November 18 to November 22, 2011

Bariloche in Argentina to Chile Chico in, where else but Chile


Lake Bariloche on a clearer day


Before we leave the volcanic ash we head out for a loop around the lake. The wind has cleared some of the ash away and we can see the Andes towering over the lake and some very impressive houses.

Then we head south on Ruta 258 to Ruta 40 – all paved roads! The weather was closing in so we decided to break out the wets. While we were on the side of the road getting organised two blokes on GS 650s rode by giving us a wave. The scenery is magnificent as we ride through the National Park – Naheul Haupi. The mountain passes have a high wow factor – it is impossible to be ambivalent about the sights we see. There are moments where we pinch ourselves and say ‘we are really in South America!’


The ride to Esquel is uneventful – just more wind. We are getting used to it and Brian refers to it is ‘my friend the wind’. It’s no friend of mine. Riding in these blustering gales is difficult. We tuck in and plough on – at least the road is paved.

A breakfast of sweet treats at Esquel



At Esquel we find a hosteria for the night. There are two amazing things about Hosteria Angelina. One is the owner, Carlos, who is full of knowledge about the area on both sides of the border, and the breakfast. Sweet treats are the order of the day in South America. No bacon and eggs here. We avoid them as a rule but can’t resist the apple tart with crème brulee here!





Brian chats to Tim and Klaus


We decide to head over the Andes again – this time on the dirt crossing at Futaleufu. We meet the two 650 riders at the border – they are Germans Tim and Klaus – father and son doing a road trip together. The road was recommended to us by Uli and we have been told the gravel is pretty good. It’s another hard and dusty ride. The mountain passes are breathtaking and the ‘wow’ factor is high. We cross a massive river and meet up with Tim and Klaus again at a photo opportunity.
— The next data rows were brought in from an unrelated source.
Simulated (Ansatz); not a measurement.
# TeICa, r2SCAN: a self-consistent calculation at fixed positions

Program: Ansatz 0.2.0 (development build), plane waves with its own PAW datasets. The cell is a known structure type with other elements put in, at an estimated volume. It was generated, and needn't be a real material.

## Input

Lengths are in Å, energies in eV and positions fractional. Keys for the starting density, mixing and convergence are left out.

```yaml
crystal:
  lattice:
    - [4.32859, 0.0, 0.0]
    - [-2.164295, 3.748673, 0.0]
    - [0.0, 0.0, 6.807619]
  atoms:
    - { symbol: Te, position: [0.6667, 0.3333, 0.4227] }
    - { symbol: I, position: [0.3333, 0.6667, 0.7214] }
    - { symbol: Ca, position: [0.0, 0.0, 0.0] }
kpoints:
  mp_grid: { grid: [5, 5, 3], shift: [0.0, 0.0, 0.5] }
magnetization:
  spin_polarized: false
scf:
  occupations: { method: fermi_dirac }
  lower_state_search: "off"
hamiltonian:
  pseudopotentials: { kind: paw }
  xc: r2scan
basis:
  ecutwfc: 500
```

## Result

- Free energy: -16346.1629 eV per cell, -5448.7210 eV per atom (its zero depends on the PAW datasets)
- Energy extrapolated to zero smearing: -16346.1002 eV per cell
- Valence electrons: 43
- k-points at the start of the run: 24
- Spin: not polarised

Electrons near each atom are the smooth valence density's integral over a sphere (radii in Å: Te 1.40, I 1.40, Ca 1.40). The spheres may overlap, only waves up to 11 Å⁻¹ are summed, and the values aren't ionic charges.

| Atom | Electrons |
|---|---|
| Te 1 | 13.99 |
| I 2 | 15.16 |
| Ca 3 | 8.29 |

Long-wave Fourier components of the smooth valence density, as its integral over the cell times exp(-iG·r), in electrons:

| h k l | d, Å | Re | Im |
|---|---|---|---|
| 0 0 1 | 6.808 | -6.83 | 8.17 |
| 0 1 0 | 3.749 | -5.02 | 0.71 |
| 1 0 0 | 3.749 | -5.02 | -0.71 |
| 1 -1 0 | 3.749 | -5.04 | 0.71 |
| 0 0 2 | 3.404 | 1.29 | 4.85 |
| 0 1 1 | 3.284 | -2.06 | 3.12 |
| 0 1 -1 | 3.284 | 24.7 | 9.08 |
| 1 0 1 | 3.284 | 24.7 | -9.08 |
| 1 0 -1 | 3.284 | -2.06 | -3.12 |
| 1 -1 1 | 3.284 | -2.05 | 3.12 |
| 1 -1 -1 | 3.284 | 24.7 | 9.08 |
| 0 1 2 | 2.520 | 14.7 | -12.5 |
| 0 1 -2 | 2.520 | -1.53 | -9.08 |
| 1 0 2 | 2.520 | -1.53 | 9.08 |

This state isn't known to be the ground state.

Around 5.00 pm it’s getting cold and the wind is bitter. We call it a day at La Junta at a hotel recommended to us by Carlos – Espacio Y Tiempo – time and space. We’ve just settled in to the bar when Tim and Klaus walk in.  Good company, good food and good wine after a long day on the road – it doesn’t get much better than this.

Ripio in the wet



Then the rain came – and it bucketed down! We toss up staying another day but decide to press on. It’s only 6.5 degrees and the rain has made the ripio slushy and slippery. There is one stretch where road workers have dumped sand and rocks on the road that Brian has to tackle alone and I walk behind.





And the rain just kept falling




The road narrows as it climbs into the mountains. It’s hard going for man, woman and bike! Luckily we don’t encounter too much traffic coming the other way – there’s no room for error in these conditions.

And then, after 103 very slow, cold and wet ks we encounter the paved road! Yippee! We pass Tim and Klaus but this is not the time to stop and chat. It’s still bucketing down.






About 30 ks from Coyhaique the rain stops and the sun comes out just in time for us to enjoy a waterfall dedicated to the Virgin Mary and some rolling hills. At Coyhaique a hot bath and warm, dry clothes are the order of the day.

The bike is squeezed on to the ferry to Chile Chico



The gravel has lost its appeal. We take the paved road to Puerto Ingeniero Ibanez and the car ferry to Chile Chico. What an experience! There are about 100 passengers and they’ve been shopping. There are boxes by the score, kegs of beer, a TV, a huge coffee machine. They just keep on coming and loading their goodies. We wonder if there will be room for us.

Eventually Brian rides up the steep ramp and the deck hands manhandle the bike into a corner near the kegs and the paint tins. There’s no room in the cabin so we sit on the kegs for the 2 ½ hour crossing of Lago General Carrera. A night in Chile Chico and then we’ll continue heading south.